Allerton College was the largest secondary school for girls in Sutton in 1900, most of the others being private houses adapted for use as schools. On the opposite side of Lichfield Road from Allerton College was Iona Cottage, now 69 Lichfield Road, where the Miss Culls kept a select prep school. This started in about 1893, and Francis Brett Young was one of the first pupils, sent there because it had been patronised by royalty; in 1901 all six of the boarders were girls of secondary school age, two of them from Ceylon.

In an almost identical cottage-style Victorian house of the 1870s round the corner in Anchorage Road was Ashtree House High School for Girls, advertised as a day and boarding school with a kindergarten class for juniors. The Principal was Miss Amelia Tye aged 54, and two teachers lived in, Mary Haigh, 19, the English teacher, and Maud Evans, 22, for music. Most of the pupils were day-girls who lived locally - the three boarders were from Dudley, Somerset and Water Orton. This school may have been the successor to Miss Layht’s Ladies School of 1891, located in Wellington Terrace, the row of houses above the Fire Station in Lichfield Road - she had five girl boarders.

Ten years earlier Ashtree House was home to George Masters, a commercial traveller. His wife Fanny, aged 31, had a deaf nephew, 19-year old Albert Rutherford, living in, and she had set herself up as a teacher of deaf children. A governess and five deaf children, aged between seven and fifteen, two girls and three boys, were boarders there, one from Glasgow and one from Bangor in Wales.

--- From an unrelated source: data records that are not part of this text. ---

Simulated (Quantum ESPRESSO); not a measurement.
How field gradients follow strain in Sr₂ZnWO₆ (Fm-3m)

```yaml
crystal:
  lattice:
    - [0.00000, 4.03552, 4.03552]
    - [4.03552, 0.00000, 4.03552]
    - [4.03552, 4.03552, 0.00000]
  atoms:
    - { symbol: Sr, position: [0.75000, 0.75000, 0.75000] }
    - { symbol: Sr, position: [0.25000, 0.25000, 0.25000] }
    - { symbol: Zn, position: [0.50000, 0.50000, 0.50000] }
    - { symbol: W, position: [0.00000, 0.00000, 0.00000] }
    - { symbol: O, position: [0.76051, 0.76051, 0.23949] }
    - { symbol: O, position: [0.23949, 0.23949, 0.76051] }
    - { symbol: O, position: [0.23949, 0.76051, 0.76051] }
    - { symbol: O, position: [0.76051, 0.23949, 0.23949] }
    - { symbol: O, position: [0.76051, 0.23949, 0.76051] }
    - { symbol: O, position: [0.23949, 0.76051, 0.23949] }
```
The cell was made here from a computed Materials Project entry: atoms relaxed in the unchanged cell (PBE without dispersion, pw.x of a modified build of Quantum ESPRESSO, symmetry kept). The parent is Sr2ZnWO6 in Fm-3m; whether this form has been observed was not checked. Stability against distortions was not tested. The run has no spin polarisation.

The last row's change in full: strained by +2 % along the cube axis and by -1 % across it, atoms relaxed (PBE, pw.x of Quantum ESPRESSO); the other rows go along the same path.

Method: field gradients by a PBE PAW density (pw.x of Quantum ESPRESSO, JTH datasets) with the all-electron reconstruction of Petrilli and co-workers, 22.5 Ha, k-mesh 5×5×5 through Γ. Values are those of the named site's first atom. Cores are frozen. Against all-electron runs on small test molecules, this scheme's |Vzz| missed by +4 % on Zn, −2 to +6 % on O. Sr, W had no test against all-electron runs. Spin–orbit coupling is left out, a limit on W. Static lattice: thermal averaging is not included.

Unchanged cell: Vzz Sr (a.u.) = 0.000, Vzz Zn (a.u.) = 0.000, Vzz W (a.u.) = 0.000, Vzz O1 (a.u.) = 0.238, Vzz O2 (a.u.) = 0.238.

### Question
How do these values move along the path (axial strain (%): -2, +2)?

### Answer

Another specialist school was Brookdale Academy of Music in Manor Road, where Mrs. Elizabeth Adcocke taught piano, organ, singing and harmony. Nearby in Clifton Road was Avondale School, “The only high class preparatory school in the neighbourhood of Sutton” where boarders could expect “excellent diet and every home comfort”.

The advertisement for Miss Pratt’s school at Fair View in Walsall Road Four Oaks, targets the newly-rich manufacturers who were moving into the area and moving up to the gentry class. She would “receive a limited number of young gentlewomen” and “special care and attention are bestowed on delicate or backward girls”. English, French, Latin, Music, Painting, Drawing Needlework and Calisthenics were the subjects taught and the fees for board and education were thirty-five to forty-five guineas per annum. “A few daily pupils are received” according to the advertisement, but the census shows only three boarders at Fair View, teenagers from as far away as Stamford (Lincolnshire) and Norfolk, so there must have been a good number of local girls as daily pupils to make the school viable.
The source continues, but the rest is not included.